Dennis Dammerman’s legacy will stretch across academia, international business, horse racing and anyone touched by his generous spirit.
That spirit gave out Tuesday, when the Saratoga Springs resident died at 67.
In the business world, he will be remembered for his rapid rise through the ranks and long career with General Electric, where he hired and mentored current CEO and Chairman Jeff Immelt, according to a company news release. Dammerman joined GE in 1967 in his 20s and in 1984, at age 38, was tapped to become the youngest CFO in company history.
“I will always be grateful to Dennis for the time he took to help me when I became CEO,” Immelt said in a note to employees. “He was a great mentor, coach and partner.”
He added that Dammerman was also a source for the right answer to any hard questions.
His ties to the area included serving on the New York Racing Association board of directors, as well as spending about a decade on the Skidmore College board of trustees. Michael T. Casey, the college’s vice president for advancement, said Dammerman’s death is a major loss for the community.
“He was a generous guy in all sort of ways,” Casey said. “He will be missed.”

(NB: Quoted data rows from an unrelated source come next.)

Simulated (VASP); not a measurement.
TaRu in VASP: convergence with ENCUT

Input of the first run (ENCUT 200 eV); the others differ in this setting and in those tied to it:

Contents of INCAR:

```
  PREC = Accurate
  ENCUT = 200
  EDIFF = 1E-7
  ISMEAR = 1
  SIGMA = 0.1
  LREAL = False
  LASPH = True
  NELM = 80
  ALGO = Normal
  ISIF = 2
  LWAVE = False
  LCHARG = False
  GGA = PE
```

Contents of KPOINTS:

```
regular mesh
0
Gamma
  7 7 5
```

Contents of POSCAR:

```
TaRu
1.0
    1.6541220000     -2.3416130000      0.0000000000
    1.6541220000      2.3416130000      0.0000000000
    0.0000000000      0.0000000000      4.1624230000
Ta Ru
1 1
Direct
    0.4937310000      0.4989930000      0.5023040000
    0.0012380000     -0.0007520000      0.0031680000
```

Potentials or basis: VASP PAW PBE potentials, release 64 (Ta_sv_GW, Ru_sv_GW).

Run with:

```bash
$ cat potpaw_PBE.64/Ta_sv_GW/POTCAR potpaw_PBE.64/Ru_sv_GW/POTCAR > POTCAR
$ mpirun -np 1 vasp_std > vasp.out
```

One example of that generosity was an undisclosed donation Dammerman and his wife, Marsha, made to the Saratoga YMCA in 2006. He was also generous with his time with students, Casey said, noting Dammerman was more than willing to offer advice or help with networking for alumni.
Casey said part of what drew the horse lover to the area and to the college’s board, with which he was very active, was Skidmore’s hunter and jumper show every June. The Dammermans were regulars every year, he said.
Dammerman retired from GE in 2005, when he was serving as vice chairman of the board and an executive officer. At the time, he was also working as director, chairman and CEO of GE Capital Services.
According to a GE news release, Dammerman was honored in 1998 with the Lifetime Achievement Award for CFO Excellence from CFO magazine.
The current chairman and CEO of GE Capital, Keith Sherin, who followed Dammerman as General Electric CFO, credited his predecessor with setting the gold standard for financial leadership development.
“He trained an entire generation of GE financial leaders, and we all owe him a debt of gratitude,” Sherin said in a statement.